Wednesday, September 11, 2024

Parsing Large JSON Files using Jackson Streaming API Example

In the last couple of JSON tutorials for Java programmers, we have learned how to parse JSON using JSON-Simple library, parsing JSON array to Java array using GSon, and in this tutorial, we will learn how to parse a large JSON file in Java using Jackson's Streaming API. Jackson is one of the most popular JSON processing frameworks and provides three main models to parse and process JSON data including Streaming API, data binding, and tree model. Out of these three, Streaming works at the lowest level and can be used to parse huge JSON responses up to even gigabytes of size. If you are familiar with XML parsing, then you know that how difficult it is to parse huge XML files with DOM parser because it fully loads the file in memory before you can process it.

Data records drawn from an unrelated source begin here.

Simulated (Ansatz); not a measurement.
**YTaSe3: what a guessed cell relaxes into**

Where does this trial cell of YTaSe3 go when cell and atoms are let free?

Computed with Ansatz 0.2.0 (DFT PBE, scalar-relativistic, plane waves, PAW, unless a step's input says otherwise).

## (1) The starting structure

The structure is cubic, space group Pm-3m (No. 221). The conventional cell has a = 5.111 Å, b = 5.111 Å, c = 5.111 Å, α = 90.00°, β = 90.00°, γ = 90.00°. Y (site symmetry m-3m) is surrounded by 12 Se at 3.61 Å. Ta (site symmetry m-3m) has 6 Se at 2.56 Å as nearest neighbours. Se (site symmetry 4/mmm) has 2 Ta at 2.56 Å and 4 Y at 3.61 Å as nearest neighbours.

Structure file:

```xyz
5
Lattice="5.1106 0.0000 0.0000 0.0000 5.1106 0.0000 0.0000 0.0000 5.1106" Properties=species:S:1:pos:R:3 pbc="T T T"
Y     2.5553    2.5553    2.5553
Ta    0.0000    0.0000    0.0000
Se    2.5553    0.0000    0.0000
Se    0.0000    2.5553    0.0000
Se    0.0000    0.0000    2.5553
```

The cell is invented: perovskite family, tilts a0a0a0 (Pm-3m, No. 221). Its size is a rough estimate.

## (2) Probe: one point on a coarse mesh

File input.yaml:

In case you have low memory e.g. Android devices you can't use that to parse XML. Thankfully, XML provides SAX and StAX parsers which are streaming-based and can be used to process huge files without loading them completely in memory.

Out of these two, StAX is even better because it allows pull-based processing where the client pulls data from parser instead of parser pushing data, which is the case with SAX parser. Jackson's Streaming API is similar to the StAX parser. You can pull the data you want and ignore what you don't want.

Though performance doesn't come without a cost, using Streaming API is a little difficult than using other Jackson models which provides a direct mapping between Java and Jackson objects. You have to handle all JSON data by yourself while using Streaming API.

And, if you are new to JSON Parsing in Java then I highly recommend you check out Jackson library. It's a very useful, versatile, and high-performance library for parsing JSON and CSV files and I think every Java developer should know about it.

If you need a resource, check out Jackson Quick Start: JSON Serialization With Java Made Easy - a free course on Udemy to learn Jackson API basics.






Benefits of using Jackson Streaming API

There are several advantages of using Jackson's Streaming API to parse JSON String or convert Java object to JSON, but the most important one is that its very efficient.

It has least memory and processing overhead and is extremely useful to parse large JSON responses, for example a JSON response containing thousands of order or list of books or list of electronic items downloaded from e-commerce sites like eBay or Amazon. 

Talking about other two model of Jackson API, data binding model converts JSON to and from Java object based either annotation or Java bean convention, while Tree Model provides a mutable in-memory tree representation of a JSON document, similar to DOM parser. 

In short, Streaming API is most powerful, has less memory and CPU overhead but tricky to use, while data binding is often most convenient, on the other hand Tree Model is most flexible.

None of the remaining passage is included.